Monday, January 26, 2009

Bill Draws Protest



BILLINGS - A Montana house bill had dog owners around the state and even the country up in arms Thursday.
The bill was quickly shot down in its first hearing Thursday in the State House. State representatives heard the bill Thursday that would have banned pit-bulls and other similar dogs if passed. It's widely known as breed specific legislation, and Montana is not the first state to consider it.

Beau Schmieding grew up with pit bulls, and loved them so much he just got another. "This is Flukie Tank Schmieding, and he's 6 months old," says Schmieding. Dog lovers like him from around the state swarmed Helena Thursday, many outraged by proposed House Bill 191.

Two recent pit bull maulings in Billings led State Representative Robyn Driscoll to introduce the bill that would ban the dogs. Since then Driscoll and others in the House have been bombarded with emails, not just from Montana but around the world.

"This bill does not kill dogs. People are saying I'm going to take their dogs and euthanize them. This bill grandfathers in dogs that are alive and well in Montana." The bill wouldn't only ban pit bulls, it would also ban Staffordshire Bull Terriers, American Staffordshire Terriers, American Bull Dogs and any cross there-of.

"I'm sure there are nice pit bulls but I was talking with one of our deputy county attorneys and his analogy was, in Montana we have guns but we regulate them and if there's one that's so dangerous and such a threat we outlaw it, like machine guns," said Driscoll.

The bill would have meant all unregistered dogs falling under the bill could be confiscated and euthanized. It also would have mandated that they be muzzled and leashed at all times when in public. "What's he going to think? He'll probably feel like I'm punishing him every time we go out," said Schmieding.

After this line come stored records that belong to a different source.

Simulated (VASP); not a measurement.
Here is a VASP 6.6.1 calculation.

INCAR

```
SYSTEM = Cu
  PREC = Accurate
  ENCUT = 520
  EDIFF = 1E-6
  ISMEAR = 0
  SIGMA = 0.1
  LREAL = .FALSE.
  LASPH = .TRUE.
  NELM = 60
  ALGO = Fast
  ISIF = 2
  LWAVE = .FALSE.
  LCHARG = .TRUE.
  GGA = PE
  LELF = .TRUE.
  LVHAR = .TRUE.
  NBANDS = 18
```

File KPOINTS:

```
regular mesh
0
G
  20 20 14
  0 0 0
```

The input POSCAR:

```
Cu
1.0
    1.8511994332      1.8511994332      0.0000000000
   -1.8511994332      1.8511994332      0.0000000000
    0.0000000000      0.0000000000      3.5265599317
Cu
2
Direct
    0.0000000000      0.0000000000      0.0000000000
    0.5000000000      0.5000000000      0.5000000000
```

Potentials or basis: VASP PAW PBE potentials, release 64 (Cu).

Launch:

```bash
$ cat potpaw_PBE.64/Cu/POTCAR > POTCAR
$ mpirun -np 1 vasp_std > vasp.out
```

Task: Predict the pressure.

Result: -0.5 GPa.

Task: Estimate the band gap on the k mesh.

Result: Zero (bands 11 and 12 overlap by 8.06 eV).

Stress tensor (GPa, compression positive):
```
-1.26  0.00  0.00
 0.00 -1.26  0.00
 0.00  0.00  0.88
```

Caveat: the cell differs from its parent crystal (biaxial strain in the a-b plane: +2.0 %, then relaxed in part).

Schmieding, like many pit bull owners, didn't see the merit of the bill; and many of them said so at the hearing on Thursday. "He's the best friend I've ever had, it's just the reputation," says Schmieding. But outraged owners weren't the only ones against it. The U.S Humane Society says singling out a breed is not an efficient way to protect people from dangerous dogs.

The bill was shot down with a voice vote Thursday in its hearing. No word yet if Driscoll will try to rework and her bill and give it a go again. Ekalaka and Libby, Montana already have pit bull bans on the books.